Awarded Projects of Third ANR-NRF Joint Grant Call

The third ANR-NRF Joint Grant Call, with a focus on materials applied to specific societal challenges, was launched in September 2016. 43 full proposals were received when the call closed in April 2017. 

Following evaluation by a joint evaluation panel from ANR and NRF, the following projects were awarded. 

1. Controlling valley polarization in 2D transition metal dichalcogenides with CHIRAL plasmonic nanostructures (2D-CHIRAL)

Chiral plasmonic structure has the ability to produce super-chiral electromagnetic fields, which can be used to control valley polarization inside the transition metal dichalcogenides (TMDs). Project 2D-CHIRAL seeks to study the coupling between chiral plasmonics and valley polarized emission of the TMDs, including the hybridized sample fabrication and optical characterization. This aims to develop compact and efficient sources of chiral light based on the coupling of chiral plasmonics nanostructures and a single layer of TMDs. Professor Qihua Xiong from Division of Physics and Applied Physics, School of Physical and Mathematical Sciences, Nanyang Technological University (NTU) and assistant professor Davy Gérard from University of Technology of Troyes (UTT) are the coordinating partners for this project. 

2. Planar THz GaN Gunn nanodiodes based emitter/receiver for ultra high-speed communications (GaNGUN)

The GaNGUN project addresses the bottleneck of Terahertz Science and Technology where the prime challenge is the fabrication of room temperature, continuous wave, compact, tunable and powerful sources. Solid-state emitters and detectors at THz frequencies will be developed in this study by exploring the attractive properties of Gallium Nitride semiconductor and the advantages of novel device architecture such as self-switch diode to meet this challenge. At the conclusion of the project, a simple THz emission/ detection subsystem for telecommunication applications will be demonstrated. The coordinating partners for this project are Associate Professor K Radhakrishnan from the School of Electrical and Electronic Engineering (in collaboration with CINTRA) at Nanyang Technological University and Professor Gaquiere Christophe from IEMN/University of Lille 1, France.

3. Precisely controlled nanomaterials to catalyse the transformation of CO2 into fuels and platform molecules (PRECINANOMAT)

The project PRECINANOMAT aims to develop nanomaterials constituted of precisely controlled and supported metal nanoparticles (NPs) to assess their catalytic performance toward the production of fuels and platform molecules from CO2. This project targets to bring novelty and breakthroughs by providing efficient catalytic materials for the valorization of CO2 and thus contribute to answering the future needs in energy and value-added chemicals. Assistant Professor Yan Ning from Department of Chemical and Biomolecular Engineering, Faculty of Engineering, National University of Singapore (NUS) and Senior Researcher Karine Philippot from CNRS-LCC Toulouse are partnering to work on this project. 

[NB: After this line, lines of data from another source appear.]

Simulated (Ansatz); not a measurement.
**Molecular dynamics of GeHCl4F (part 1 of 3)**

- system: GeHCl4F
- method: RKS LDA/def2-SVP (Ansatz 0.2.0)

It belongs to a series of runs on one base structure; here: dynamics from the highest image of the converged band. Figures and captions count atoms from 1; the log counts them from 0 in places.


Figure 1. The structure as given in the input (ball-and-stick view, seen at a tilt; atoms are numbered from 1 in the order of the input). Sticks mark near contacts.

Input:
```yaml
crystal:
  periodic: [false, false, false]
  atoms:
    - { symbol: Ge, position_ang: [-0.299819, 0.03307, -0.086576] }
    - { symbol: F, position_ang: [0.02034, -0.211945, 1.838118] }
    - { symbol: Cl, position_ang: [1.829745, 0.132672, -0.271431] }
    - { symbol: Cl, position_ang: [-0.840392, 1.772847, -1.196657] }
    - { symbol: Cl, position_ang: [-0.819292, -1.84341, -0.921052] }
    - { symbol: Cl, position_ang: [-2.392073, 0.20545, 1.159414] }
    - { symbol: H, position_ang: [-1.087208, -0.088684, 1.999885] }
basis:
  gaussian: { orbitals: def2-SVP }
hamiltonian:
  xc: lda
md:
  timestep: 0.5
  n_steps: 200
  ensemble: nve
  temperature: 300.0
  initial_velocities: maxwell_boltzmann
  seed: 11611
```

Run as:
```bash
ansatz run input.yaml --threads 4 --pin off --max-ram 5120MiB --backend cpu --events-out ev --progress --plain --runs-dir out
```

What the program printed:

4. Two-dimensional nanomaterial-based metasurfaces for enhanced plasmonic sensing (2DPS)

Project 2DPS seeks to develop a plasmonic sensor based on optimized 2D nanostructures in order to achieve ultra-high sensitivity for hard-to-identify small molecules. This can be achieved by studying the new physics on the plasmonic and magneto-plasmonic effects generated by the coupling between 2D nanomaterials and gold metasurfaces. The aim is to miniaturize the plasmonic sensor for commercial applications. Associate Professor Yong Ken Tye from the School of Electrical and Electronic Engineering (in collaboration with CINTRA), College of Engineering, Nanyang Technological University (NTU) and Dr. Nicolas Tiercelin of CNRS are the coordinating partners for this project.

5. Validation of near-future quantum technologies (VanQuTe)

Technologies that exploit quantum mechanics at a fundamental level are set to bring about major advances in metrology, communications security and computation. The VanQuTe project aims to develop verification and validation techniques for these emerging technologies, focusing on near term devices. The project combines the expertise of groups across Singapore (J. Fitzsimons at SUTD, R. Jain at NUS and M. Gu at NTU) and France (D. Markham, E. Diamanti and E. Kashefi at LIP6 and S. Perdrix and E. Jeandel at LORIA) in both theoretical and experimental quantum information processing.